Saturday 30 November 2013

Museum Loans, not as easy as they say

Alongside the usual "me-me-me" cravings of US lobbyists for the whole world's cultural heritage to be packed up and sent off to a collection conveniently near to them, a timely article from ArtWatch UK ('Bubbles burst', 25 November 2013) sets forward the other side of the story. Basically, it demonstrates that the antiquitist lobbyists have no idea what is involved (so, no surprise there). The article addresses the issues surrounding the current trend for "blockbuster" travelling exhibitions of art, but: 
as more and more of Art’s Flying Dutchmen encircle the globe, an awful lot of holes are appearing in the collections of great museums – as at the Louvre, as Didier Rykner has eloquently demonstrated (“The Louvre Invents the Gruyère Museum” ). This development is perverse as well as regrettable: a chief defence that museums make when seeking funding for expensive acquisitions is that they are needed to fill crucial gaps in a collection.
In the article, Michael Daley talks therefore of "museums gutting themselves to feed international loan exhibitions". It seems US collectors fail to appreciate that a museum's collection should be the reflection of a specific collecting policy, in which each work has (should have) a specific place and purpose to fulfil, packing individual pieces off to America for any time weakens the story the museum has to tell. The increasing numbers of objects loaned out by the Victoria and Albert and British Museums are cited as examples. 
It would seem that nothing in museums is now safe from this international exhibitions jamboree – no work plays too important a role within a collection, or is too fragile, or too unwieldy, to prevent curators from taking a gamble with its welfare (in hope of reciprocal loans and a curatorial buzz). The Metropolitan Museum in New York is one of the most voracious recipient/organisers of exhibitions. It needs to be. Its special exhibitions, which are free, are the biggest justification for the museum’s whopping “recommended” $25 entrance charge (the legality of which is under challenge).
Another phenomenon of our times is the creation on an increasingly large scale of foreign branches of established museums (citing Ruth Osborne, “The Dismemberment of the Louvre: Travels to Louvre Abu Dhabi promise damages and leave Parisian Museum-goers in the Lurch”). This becomes:
part of international “rebranding exercises” in which museum annexes are created in improbable but rich centres so that museums may present themselves as pan-national or global brands (along with Gucci now read Guggenheim). A lot of money is being made and a lot of careers advanced.
The article discusses the problems of getting the objects out of the country. Analogous to the recent Sicilian issue there are problems with loaning objects from the Burrell Collection in Glasgow, where first the Scottish Parliament has to overturn "the prohibitions in Sir William Burrell’s bequest on all foreign loans".

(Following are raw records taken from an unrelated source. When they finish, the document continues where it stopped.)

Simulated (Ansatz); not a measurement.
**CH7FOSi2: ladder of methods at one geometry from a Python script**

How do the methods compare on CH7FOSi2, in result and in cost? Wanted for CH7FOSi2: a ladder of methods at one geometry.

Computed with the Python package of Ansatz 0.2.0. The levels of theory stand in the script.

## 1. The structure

Then there are the issues of the vulnerability of many objects in transport. The examples discussed are modern, such as Matisse's collage "The Snail" and mural La Danse. The former has yet to travel (and in the case of such a bulky and fragile work, it is unclear how this will happen), while the latter when "detached from its permanent home at the Barnes Foundation, Merion, and sent off at  [...] it was to return home badly damaged".  

Due to the manner in which they are painted, the paintings of the British artist JMW Turner are exceptionally vulnerable: "He is not a resource that can be exploited indefinitely…” the Turner scholar, Andrew Wilton is quoted as saying. The Boston Museum of Art’s Turner ("Slavers throwing overboard the dead and dying – Typhoon coming on") was loaned to Britain's Tate in 2000. On arrival in London, it was examined thoroughly, and its condition was stable. After display in the London gallery, it was repacked and sent back to America/ On arrival there, it was found that found to be damaged and “extremely unstable” , the picture had "reacted significantly to the voyage” and lost flakes of paint. It is reported that the British replied sanguinely "Turner’s paintings are notorious for becoming unstable”. So, Daley asks, why are objects like this being loaned out?
There is a really eye-opening expose of another issue at the bottom of this article. This concerns a discussion in 2003 and 2004 of the present state after "conservation" of a painting by Turner ‘Rockets and Blue lights (Close at Hand) to Warn Steamboats of Shoal Water’ which was once a painting of two steamboats in distress, not of one. The second was removed (together with making huge alterations to the sky, and the removal of storm-driven smoke from the funnels of the original pair of steamboats) by twentieth century restorers apparently after its acquisition by the Sterling and Francine Clark Art Institute of Williamstown, USA. If that is true, this raises the question about the care many exported artworks receive at the hands of US collectors. Why was this painting altered so extensively, and where is the documentation of this work?